LU Decomposition

Principle

LU decomposition factors a matrix into a product

\[ A=LU, \]

where \(L\) is lower triangular and \(U\) is upper triangular. In this course convention, \(L\) has ones on its diagonal.

LU decomposition is useful when the same matrix \(A\) is used with many different right-hand sides. Once \(A=LU\) is known, each new system can be solved using two triangular systems.

Notation

• \(L\) is a lower triangular matrix: its nonzero entries are on or below the main diagonal.
• \(U\) is an upper triangular matrix: its nonzero entries are on or above the main diagonal.
• The course convention uses \(1\)s on the diagonal of \(L\).
• \(\mathbf{u}\) is an intermediate vector used when solving \(A\mathbf{x}=\mathbf{b}\).

Method

To solve \(A\mathbf{x}=\mathbf{b}\) after finding \(A=LU\):

1. Replace \(A\mathbf{x}=\mathbf{b}\) with \(LU\mathbf{x}=\mathbf{b}\).
2. Let \(\mathbf{u}=U\mathbf{x}\).
3. Solve \(L\mathbf{u}=\mathbf{b}\) by forward substitution.
4. Solve \(U\mathbf{x}=\mathbf{u}\) by backward substitution.

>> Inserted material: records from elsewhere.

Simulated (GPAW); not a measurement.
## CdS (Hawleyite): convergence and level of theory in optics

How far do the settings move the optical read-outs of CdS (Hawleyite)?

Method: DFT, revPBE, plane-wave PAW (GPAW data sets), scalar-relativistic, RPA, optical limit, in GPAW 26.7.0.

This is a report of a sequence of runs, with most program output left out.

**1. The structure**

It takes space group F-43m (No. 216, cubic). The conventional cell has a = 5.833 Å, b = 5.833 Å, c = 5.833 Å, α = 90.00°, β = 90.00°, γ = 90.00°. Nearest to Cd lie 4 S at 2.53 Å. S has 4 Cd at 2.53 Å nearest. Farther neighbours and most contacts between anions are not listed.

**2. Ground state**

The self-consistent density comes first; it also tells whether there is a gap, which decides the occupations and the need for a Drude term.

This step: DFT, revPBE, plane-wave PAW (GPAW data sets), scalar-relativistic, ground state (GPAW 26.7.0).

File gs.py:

Forward substitution moves from the first row downward. Backward substitution moves from the last row upward.

Rules

• The multiplication order is \(A=LU\), not usually \(A=UL\).
• \(L\) is lower triangular and has ones on the diagonal in the course convention.
• \(U\) is upper triangular.
• First solve \(L\mathbf{u}=\mathbf{b}\), then solve \(U\mathbf{x}=\mathbf{u}\).
• Pivot conditions matter: if a required pivot is zero, row swaps or a modified decomposition may be needed.
• This topic is included for completeness and repeated-solve applications, even though the source labels it not examinable.

Examples

Let

\[ L=\begin{pmatrix} 1&0&0\\ 2&1&0\\ -1&3&1 \end{pmatrix}, \quad U=\begin{pmatrix} 2&1&1\\ 0&3&-1\\ 0&0&4 \end{pmatrix}, \quad \mathbf{b}=\begin{pmatrix}4\\11\\11\end{pmatrix}. \]

To solve \(A\mathbf{x}=\mathbf{b}\) for \(A=LU\), first solve

\[ L\mathbf{u}=\mathbf{b}. \]

This gives

\[ \begin{aligned} u_1&=4,\\ 2u_1+u_2&=11,\\ -u_1+3u_2+u_3&=11. \end{aligned} \]

Therefore \(u_1=4\), \(u_2=3\), and \(u_3=6\). So

\[ \mathbf{u}=\begin{pmatrix}4\\3\\6\end{pmatrix}. \]

Now solve

\[ U\mathbf{x}=\mathbf{u}. \]

This gives

\[ \begin{aligned} 2x+y+z&=4,\\ 3y-z&=3,\\ 4z&=6. \end{aligned} \]

Backward substitution gives \(z=\frac{3}{2}\), then \(y=\frac{3}{2}\), then \(x=\frac{1}{2}\). Hence

\[ \mathbf{x}=\begin{pmatrix}\frac{1}{2}\\\frac{3}{2}\\\frac{3}{2}\end{pmatrix}. \]

The same \(L\) and \(U\) could now be reused for a different right-hand side \(\mathbf{b}\).

Checks

• Check the multiplication order: the factorisation is \(A=LU\).
• Check triangular direction: \(L\) is lower triangular and \(U\) is upper triangular.
• Check that \(L\) has ones on the diagonal when using the course convention.
• Check that forward substitution is used for \(L\mathbf{u}=\mathbf{b}\) and backward substitution is used for \(U\mathbf{x}=\mathbf{u}\).
• Check pivot conditions before forming or using an LU decomposition; zero pivots may require row swaps or another method.